November 09, 2005

Arikamedu archaeological site


Arikamedu has a unique sequence of archeological cultural deposit from Iron Age (300 BC) to French rule in 1800 AD

The 60-acre archaeological site at Arikamedu near Pondicherry will soon get a major facelift. The Hindu covers this development.
"Once the land is leveled, the ASI would start new excavations. For the conservation of the old excavated site and for the new excavations the ASI would spend Rs. 10 lakhs, said T. Sathyamurthy, Superintendent ASI (Chennai Circle),. "HUDCO is expected to start the work by January next year", he added.
I was particularly thrilled to read ""A master plan is also being worked for Senji Fort, near Tindivanam. The idea is to make Arikamedu-Senji-Thiruvannamalai a heritage tourism circuit," he added."
Ideas like this should be encouraged & more such circuits should be developed.

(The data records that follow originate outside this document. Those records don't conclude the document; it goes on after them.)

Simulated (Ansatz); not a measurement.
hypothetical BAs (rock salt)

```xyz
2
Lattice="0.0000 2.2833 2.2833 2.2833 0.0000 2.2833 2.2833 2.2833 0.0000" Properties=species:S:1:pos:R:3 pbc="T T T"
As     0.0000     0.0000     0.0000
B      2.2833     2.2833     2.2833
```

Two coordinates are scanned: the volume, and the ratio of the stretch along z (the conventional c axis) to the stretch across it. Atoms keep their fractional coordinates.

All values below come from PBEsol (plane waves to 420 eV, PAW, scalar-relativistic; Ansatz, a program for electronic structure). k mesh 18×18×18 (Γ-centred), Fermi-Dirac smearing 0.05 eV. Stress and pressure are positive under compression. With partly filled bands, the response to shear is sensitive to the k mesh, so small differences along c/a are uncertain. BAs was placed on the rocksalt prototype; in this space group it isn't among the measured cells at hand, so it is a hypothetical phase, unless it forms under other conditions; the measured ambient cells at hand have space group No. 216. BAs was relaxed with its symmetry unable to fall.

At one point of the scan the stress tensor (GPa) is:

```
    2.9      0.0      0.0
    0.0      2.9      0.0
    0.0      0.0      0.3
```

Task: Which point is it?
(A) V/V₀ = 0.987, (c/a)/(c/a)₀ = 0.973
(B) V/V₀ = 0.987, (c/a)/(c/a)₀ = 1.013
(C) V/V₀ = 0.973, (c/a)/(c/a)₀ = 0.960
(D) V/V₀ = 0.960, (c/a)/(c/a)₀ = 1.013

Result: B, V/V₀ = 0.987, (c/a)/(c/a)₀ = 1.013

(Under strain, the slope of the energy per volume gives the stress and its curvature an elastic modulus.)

Have a look at www.arikamedu.com, they have a Save Arikamedu Program running. The arikamedu blog gives us more info.

1 comment:

Tangella Madhavi said...



Hello!


Greetings from Mumbai, India

We, at BBC Worldwide, are producing a series involving human-interest stories, based on history and mythology, where the storytelling style is modern docu-contemporary. The series is essentially an unprecedented, definitive list of the people, moments and stories that have contributed to India as we know it today. This list covers the most iconic faces, incidents and things in Indian history, across different categories.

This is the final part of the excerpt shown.